Literary sources - As to literature, the Gothic novel and detective stories surely influenced the writer. In particular James Hogg’s The Private Confessions of a Justified Sinner (1824) about the double self supplied Stevenson with the material for his novel. Other examples of fiction about the “double” can be found in E. A. Poe and O. Wilde. Though Stevenson tried not to imitate the American writer, in his novel too he uses letters, creates a mysterious atmosphere and deals with dualism in man. The double personality in Stevenson is present in the dimension of the dream. His bed becomes a sort of boat on which he can travel and when he wakes up, his shadow does not want to follow him and tries to live independently; then he looks for an invisible friend with whom to share his fantasies. Since his early age Stevenson had been influenced by the stories the adults told him, in particular by the tale of Deacon Brodie, deacon and owner of a furniture factory during the day and leader of a band of robbers at night.
Scientific sources - As to scientific references, Stevenson was probably influenced by the theories of his time: the division of the brain into two halves, Charles Darwin’s studies and S. Freud’s psychoanalysis. Recent studies state that Stevenson was influenced by the stories about doctors in Edinburgh, his birthplace. It was said that university doctors needed corpses to study anatomy and that there were killers who murdered homeless people and prostitutes, and sold their bodies to the scientists. Corpses were well paid and these serial killers could easily hide in the city underworld. Stevenson had already written The Body Snatcher (1884) about the episode of Doctor Knox from Edinburgh University and the killers. This short novel was made into a film first in 1945 by Robert Wise – starring Boris Karloff and Bela Lugosi- ; then in 2010, John Landis shot Burke and Hare taken from the same story.

Setting
The story begins with Mr. Utterson and Mr. Enfield in a crowded street of London in front of a door. The door is like a curtain that hides the main character’s double personality and protects his privacy. Then the action shifts to a London enveloped in fog (Stevenson seems to ignore the anti-smog law that had cleaned the city sky) where Hyde moves as in a magic lantern, through half-deserted streets lit by lamps and full of noises. Only in this atmosphere he can commit his crimes, in the evening, when strange creatures go out to perform their hideous acts.
In the last chapter Mr. Utterson and Mr. Enfield go back to that door, and they see their friend Jekyll at the window of the same house, a house with two entrances, one respectable and the other obscure. Meaningfully enough, the front of Mr. Jekyll’s house is elegant and imposing, while Mr. Hyde’s back entrance is in ruin.
The setting seems to get narrower till, in an atmosphere full of fear, the door of the laboratory is pulled down and a corpse, the dead body of Mr. Hyde, alias Dr. Jekyll, is discovered.


Characters

Dr. Henry (Harry) Jekyll -The name Jekyll means I Kill (je is the French word for I) and it represents the effort the doctor makes to isolate his evil personality.
He is introduced only in the third chapter: Dr. Jeckyll is a handsome, tall and well proportioned man, in open contrast with the disgusting and dwarfish Hyde: the evil portion has existed for a short period and it is younger.
The Doctor was born of a wealthy family and had a very good education, nevertheless, or just for this reason, he felt fascinated by the evil that he perceived in his soul. He is a member of that master race that tried to submit other “less civilized” peoples in the Victorian period.
Dr.Jekyll is Mr.Hyde’s father in a world without women. Like Dr. Frankenstein and Dr. Faustus he has tried to reproduce human life in a laboratory, but the drug (a drug that can multiply the self as it happens in Coleridge and Baudelaire) loses its power and he is defeated.
The last irony is in his end: the man that commits suicide is Dr. Jekyll ( Hyde would never do that); but while he is dying Hyde regains his ascendancy so that Utterson and Poole do not find Jekyll’s body, but Hyde’s one.

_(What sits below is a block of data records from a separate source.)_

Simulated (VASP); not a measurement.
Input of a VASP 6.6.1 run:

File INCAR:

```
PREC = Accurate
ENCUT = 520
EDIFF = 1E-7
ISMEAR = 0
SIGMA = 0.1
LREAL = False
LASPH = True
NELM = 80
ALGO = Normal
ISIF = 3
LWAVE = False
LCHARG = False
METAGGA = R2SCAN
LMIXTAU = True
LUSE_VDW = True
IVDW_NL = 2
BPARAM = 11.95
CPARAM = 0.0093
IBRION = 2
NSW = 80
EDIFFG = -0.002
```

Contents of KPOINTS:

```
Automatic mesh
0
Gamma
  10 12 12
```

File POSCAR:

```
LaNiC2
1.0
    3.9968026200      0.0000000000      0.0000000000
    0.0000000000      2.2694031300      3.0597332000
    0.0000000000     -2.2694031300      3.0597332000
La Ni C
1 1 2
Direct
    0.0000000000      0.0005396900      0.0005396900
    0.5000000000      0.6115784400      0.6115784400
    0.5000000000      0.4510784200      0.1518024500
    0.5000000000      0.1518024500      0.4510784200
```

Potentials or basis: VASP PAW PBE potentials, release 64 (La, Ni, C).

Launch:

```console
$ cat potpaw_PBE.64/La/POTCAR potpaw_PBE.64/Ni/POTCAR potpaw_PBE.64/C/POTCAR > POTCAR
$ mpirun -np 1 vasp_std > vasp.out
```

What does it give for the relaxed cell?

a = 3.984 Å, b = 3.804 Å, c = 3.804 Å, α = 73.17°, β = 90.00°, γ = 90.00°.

Mr. Edward Hyde - Mr. Hyde represents the smaller part of Dr. Jekyll: the doctor’s clothes are too big for him. This means that Man is not divided into equal parts of good and evil, but here the evil portion expresses itself more powerfully because Man looses the control of his personality. Hyde is not physically described, but the comments of the various people that watched the episode of the girl reveal that his aspect is revolting. Hyde doesn’t act deliberately, he is pushed by instinct rather than by cruelty, but with the passing of time, his capacity for evil increases. When Hyde murders Sir Danwers, he does it apparently without any reason; this gentleman is handsome and honest, unlike Hyde that represents pure evil and looks more like an ape than like a human being (reference to Darwin).
People’s reactions when they meet Hyde reveal that his wickedness is contagious. Hyde never really speaks: he cannot express his feelings, but he is nervous when meeting other people, in particular the doctor’s respectable friends. There is no place for him in the Victorian society that tries to control and dominate instinct.

Mr.Gabriel John Utterson
- The honest, respectable, serious gentleman appears at first with Mr. Richard Enfield. He is the reliable narrator, inclined more to sympathize with people than to judge or condemn them. He deserves everybody’s confidence because he is discreet and able to keep secrets. In fact he already knows about Mr. Hyde because one of his best friends, Dr. Jekyll, has given him his will, in which he gives all his possessions to Mr. Hyde.
Mr. Utterson begins to search for Hyde suspecting him of all sorts of bad actions. He becomes a detective and even many of the adjectives and verbs he uses underline the double. He is unmarried, like many Victorian novelists, and his friends are only men. Utterson does not die because he is the narrator. He watches without judging what happens beyond the door, and in this way he lets the readers’ imagination free.

Mr Richard Enfield - Curious, lively, he involves the reader in the plot when he first introduces Mr. Hyde in the episode of the girl and the door. He is well known in town as a lover of beautiful things, so he probably exaggerates his repulsion when looking at Hyde.
Enfield cannot specify what is wrong with this man, he only senses that there is something unnatural about him.

Dr. Hastie Lanyon – Once close friend to Dr. Jekyll, he broke with him because they had different scientific opinions. The conflict between Jekyll and Lanyon represents the fight between the ancient beliefs and the new vision of a split - man, introduced by Darwin’s theories.
He dies because he refuses to accept that Dr. Jekyll may co-exists with Mr. Hyde and condemns the new revolutionary concept of man.
Under this point of view, the book itself no longer belongs to the classical novel, but to science fiction.

Mr. Guest - He is the outsider who examines the two different letters given by Jekyll to Mr. Utterson, and finds similarities in the two handwritings.

Poole - Jekyll’s butler is the typical servant we find in detective-stories. He knows everything about his master and can even recognise the doctor’s steps. So he is able to report that the man in the laboratory is not the doctor.

Inspector Newcomen of Scotland Yard - The inspector is one of the first examples of the police-detective that English literature will supply to detective stories. He joins Mr. Utterson in his search for Mr. Hyde in Soho, and follows the lawyer’s advice and logical thoughts.

Commentary
The Strange Case of Dr. Jeckyll and Mr. Hyde is one of the most familiar short stories in literature and the two names Jeckyll and Hyde have become synonyms of “split personality”.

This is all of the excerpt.